On Fri, Jun 21, 2013 at 4:59 PM, Nathan Kurz <[email protected]> wrote:
> As/if Clownfish moves to having more of a runtime role (which I think
> it has to if truly non-fragile ABI is desired) it seems like it would
> have a lot in common with the Objective C runtimes.  In particular,
> the Étoilé runtime seems to have a lot of the same features you are
> looking for.

Clownfish is a symbiotic object system.  Though it may be used standalone, it
is designed to pair with a "host" dynamic language, not to provide a platform
on top of which the dynamic language can run.

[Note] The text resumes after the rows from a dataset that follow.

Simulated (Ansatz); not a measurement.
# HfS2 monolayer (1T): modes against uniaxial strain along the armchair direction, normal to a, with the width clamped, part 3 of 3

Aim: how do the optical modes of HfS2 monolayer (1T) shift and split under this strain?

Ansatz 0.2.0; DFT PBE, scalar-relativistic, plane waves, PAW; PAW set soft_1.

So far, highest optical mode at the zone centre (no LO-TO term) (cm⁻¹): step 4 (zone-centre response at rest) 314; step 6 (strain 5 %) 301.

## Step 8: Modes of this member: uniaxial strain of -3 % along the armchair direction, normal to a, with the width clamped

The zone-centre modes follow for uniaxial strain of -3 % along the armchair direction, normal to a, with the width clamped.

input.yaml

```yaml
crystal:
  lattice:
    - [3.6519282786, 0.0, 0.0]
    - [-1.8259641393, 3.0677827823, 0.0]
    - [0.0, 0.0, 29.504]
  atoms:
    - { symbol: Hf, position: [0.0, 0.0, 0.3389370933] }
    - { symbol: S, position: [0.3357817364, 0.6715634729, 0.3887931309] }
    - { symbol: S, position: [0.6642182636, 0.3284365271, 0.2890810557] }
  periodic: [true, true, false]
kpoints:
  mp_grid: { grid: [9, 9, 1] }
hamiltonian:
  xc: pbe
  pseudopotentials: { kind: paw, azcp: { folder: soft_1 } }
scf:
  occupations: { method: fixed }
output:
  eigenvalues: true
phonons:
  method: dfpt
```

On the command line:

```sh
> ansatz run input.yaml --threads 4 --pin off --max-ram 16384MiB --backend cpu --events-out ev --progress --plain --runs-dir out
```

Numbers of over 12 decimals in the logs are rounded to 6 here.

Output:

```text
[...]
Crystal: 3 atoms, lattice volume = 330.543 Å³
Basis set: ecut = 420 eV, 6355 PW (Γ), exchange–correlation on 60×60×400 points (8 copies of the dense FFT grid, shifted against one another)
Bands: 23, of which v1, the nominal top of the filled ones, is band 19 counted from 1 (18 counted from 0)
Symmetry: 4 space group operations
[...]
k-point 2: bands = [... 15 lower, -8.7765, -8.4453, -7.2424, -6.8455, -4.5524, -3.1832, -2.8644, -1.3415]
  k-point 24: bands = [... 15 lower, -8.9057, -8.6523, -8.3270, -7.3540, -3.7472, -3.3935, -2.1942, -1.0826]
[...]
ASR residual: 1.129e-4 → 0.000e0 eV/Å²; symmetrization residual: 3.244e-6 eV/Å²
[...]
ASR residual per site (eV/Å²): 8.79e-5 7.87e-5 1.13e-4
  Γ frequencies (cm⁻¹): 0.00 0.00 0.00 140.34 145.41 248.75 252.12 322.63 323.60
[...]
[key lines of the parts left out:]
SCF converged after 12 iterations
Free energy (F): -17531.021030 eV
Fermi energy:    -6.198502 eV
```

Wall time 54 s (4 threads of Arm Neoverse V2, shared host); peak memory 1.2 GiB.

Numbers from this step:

Étoilé aims to provide "a metaobject protocol flexible enough to implement
Objective-C and other languages of interest"[1], using prototype-based
inheritance and smalltalk-style messaging.  Like the CLI, like Parrot, in
order to attain its goal of fully implementing multiple languages, Étoilé must
provide a feature set which is the *superset* of all features in all supported
languages.

In contrast, the Clownfish object model is deliberately classical and
conservative.  Instead of trying to be all things to all languages, Clownfish
only attempts to provide a *subset* of selected features.

*   Python supports coroutines, Clownfish doesn't.
*   Ruby supports attaching methods to individual objects, Clownfish doesn't.
*   Perl supports list context, Clownfish doesn't.
*   Python, Ruby and Perl all support classical inheritance -- and so does
    Clownfish.

Rather than Étoilé, the two options I'd mention as closest to Clownfish are
GObject/Vala and SWIG/C++.

    http://en.wikipedia.org/wiki/GObject
    http://search.cpan.org/perldoc?Glib::Object::Subclass
    http://en.wikipedia.org/wiki/Vala_%28programming_language%29
    http://www.swig.org/Doc2.0/SWIGPlus.html

However, neither offers a solution to the fragile ABI problem, so they are not
appropriate for CPAN-style distributed development of compiled extensions.
Admittedly, Clownfish instance variables still present fragile ABI problems at
the moment; addressing that issue is very important, in my opinion.